My wife and I recently changed towns and had to switch jobs also. I'm currently searching for a job while my wife was hired at a company and is currently undergoing her probation period.

We work in the same line of business as my wife and her company just invited me for an interview. But the thing is... I don't want to work with my wife because it will be awkward for us and for our colleagues. Don't want to go into the details but it suffices to say that I've been in this situation before and just don't want to repeat it again.

But I don't know how to refuse the interview without posing my wife at risk during her probation period. There will be absolutely no reason to refuse the job (company is OK, pay is good, it's close to home, benefits etc) so my refusal won't make sense to them.

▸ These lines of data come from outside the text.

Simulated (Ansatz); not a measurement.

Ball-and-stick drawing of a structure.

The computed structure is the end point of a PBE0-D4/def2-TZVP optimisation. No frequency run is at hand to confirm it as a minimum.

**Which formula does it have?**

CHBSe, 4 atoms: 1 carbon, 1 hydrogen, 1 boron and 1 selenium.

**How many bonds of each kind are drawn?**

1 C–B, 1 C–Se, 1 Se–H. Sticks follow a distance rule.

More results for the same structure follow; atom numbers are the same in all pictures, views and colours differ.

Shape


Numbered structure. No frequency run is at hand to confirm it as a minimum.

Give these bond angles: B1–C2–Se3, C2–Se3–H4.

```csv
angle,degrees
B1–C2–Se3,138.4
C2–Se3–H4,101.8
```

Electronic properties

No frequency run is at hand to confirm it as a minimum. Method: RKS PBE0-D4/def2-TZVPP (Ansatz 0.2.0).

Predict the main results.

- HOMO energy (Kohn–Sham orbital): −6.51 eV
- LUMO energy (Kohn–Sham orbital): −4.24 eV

How do you handle such a situation? How to gracefully decline an interview when a family member already works for the company and you don't want to affect his/her position?

  • 14
    I would be very concerned about the workplace if an action you take like declining a job offer could put your wife's position in jeopardy... Commented Jan 22, 2014 at 18:55
  • 1
    Joe's answer is perfect. Also, the way you describe it is that you haven't even interviewed with them yet, but been simply been asked to interview. It should be a easy to give a polite decline to their request. It would be much more complicated if you arrived at this conclusion after going through a lengthy interview process and receiving a written offer.
    – MikeS
    Commented Jan 23, 2014 at 0:04
  • Both top answers are very good, but I'd like to raise another question… is the company big enough to warrant you won't be working in the same room nor project? It's not an unreasonable request at all. Of course, assuming that request would fulfil your own personal restriction. It's not unreasonable or impolite to turn down an offer because they can't do that, and both top voted answers are still perfectly good wording to convey that.
    – Liz
    Commented Jan 23, 2014 at 0:19
  • A job offer and an interview invitation are not the same. A job offer, I believe, is when you're offered a job. Were you offered a job already?
    – user14154
    Commented Jan 23, 2014 at 1:30
  • @Rolf: I wasn't offered the job. Your observation is correct. I corrected the question.
    – John
    Commented Jan 23, 2014 at 10:37

4 Answers 4


How do you handle such a situation? How to gracefully decline a job offer when a family member already works for the company and you don't want to affect his/her position?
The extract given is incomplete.